While many Wall Street heavyweights remain bullish on the persistently hot artificial intelligence (AI) trade, Peter Boockvar, Chief Investment Officer of investment advisory firm OnePoint BFG Wealth Partners, is urging investors to exercise caution and not bet the entire "farm" on this technology in 2026. The firm manages $12 billion in assets.
Boockvar believes that although AI delivered astonishing returns for investors in 2025, the bigger opportunities actually lie outside the AI trade. In fact, many tech industry giants, including NVIDIA, Meta, and Microsoft, have had a "poor start" in 2026.

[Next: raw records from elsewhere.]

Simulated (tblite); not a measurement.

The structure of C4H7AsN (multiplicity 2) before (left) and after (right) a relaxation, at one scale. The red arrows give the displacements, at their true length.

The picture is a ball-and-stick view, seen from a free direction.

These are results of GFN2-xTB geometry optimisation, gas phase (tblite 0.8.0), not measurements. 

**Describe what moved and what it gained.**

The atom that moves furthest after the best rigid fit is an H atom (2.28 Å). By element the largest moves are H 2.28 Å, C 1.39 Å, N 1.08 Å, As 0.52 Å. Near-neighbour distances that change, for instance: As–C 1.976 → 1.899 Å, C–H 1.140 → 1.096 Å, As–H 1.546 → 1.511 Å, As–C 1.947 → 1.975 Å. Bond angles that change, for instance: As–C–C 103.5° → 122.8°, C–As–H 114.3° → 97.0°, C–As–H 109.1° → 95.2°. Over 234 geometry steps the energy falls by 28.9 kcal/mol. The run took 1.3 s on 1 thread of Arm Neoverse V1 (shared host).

Boockvar warned in a recently aired program that the sector's previous growth momentum is unsustainable, and the dominance of tech giants is nearing its end. In his view, the AI trade will not be the market's primary driver as investors have become accustomed to in recent years. While growth opportunities still exist, selective caution will become increasingly important.
"Investors should not blindly rely on the AI technology sector as the bellwether and should recognize that many other sectors in the market are also performing well currently," he added.
Boockvar emphasized that market winds are shifting slowly, to the detriment of well-known AI stocks. In his opinion, the market is already showing signs of fatigue, but some investors may be overlooking this. "I believe the dominance of the AI technology sector will wane in 2026," he stated, adding, "A few months ago, we saw the market's reaction to NVIDIA's earnings report. We also saw the market punish Meta for its excessive spending."
Boockvar mentioned that other top AI companies, such as Oracle, are also facing difficulties, with its poor third-quarter performance sparking concerns about AI overspending; he also cited CoreWeave, whose stock surged 90% in 2025 but continues to be dogged by concerns over its high debt and potential lack of profitability.
"I think the entire industry is becoming more fragmented. We've reached a stage where investors realize there will be both winners and losers," he further commented.
Finally, Boockvar reiterated that the surge in capital expenditure in 2025 is part of his bearish outlook for this year, arguing that companies should diversify their spending beyond data centers. "All the capital expenditure growth in 2025 went into data center construction," he said, adding, "Hopefully, in 2026, spurred by tax incentives, other sectors of the economy can pick up the baton."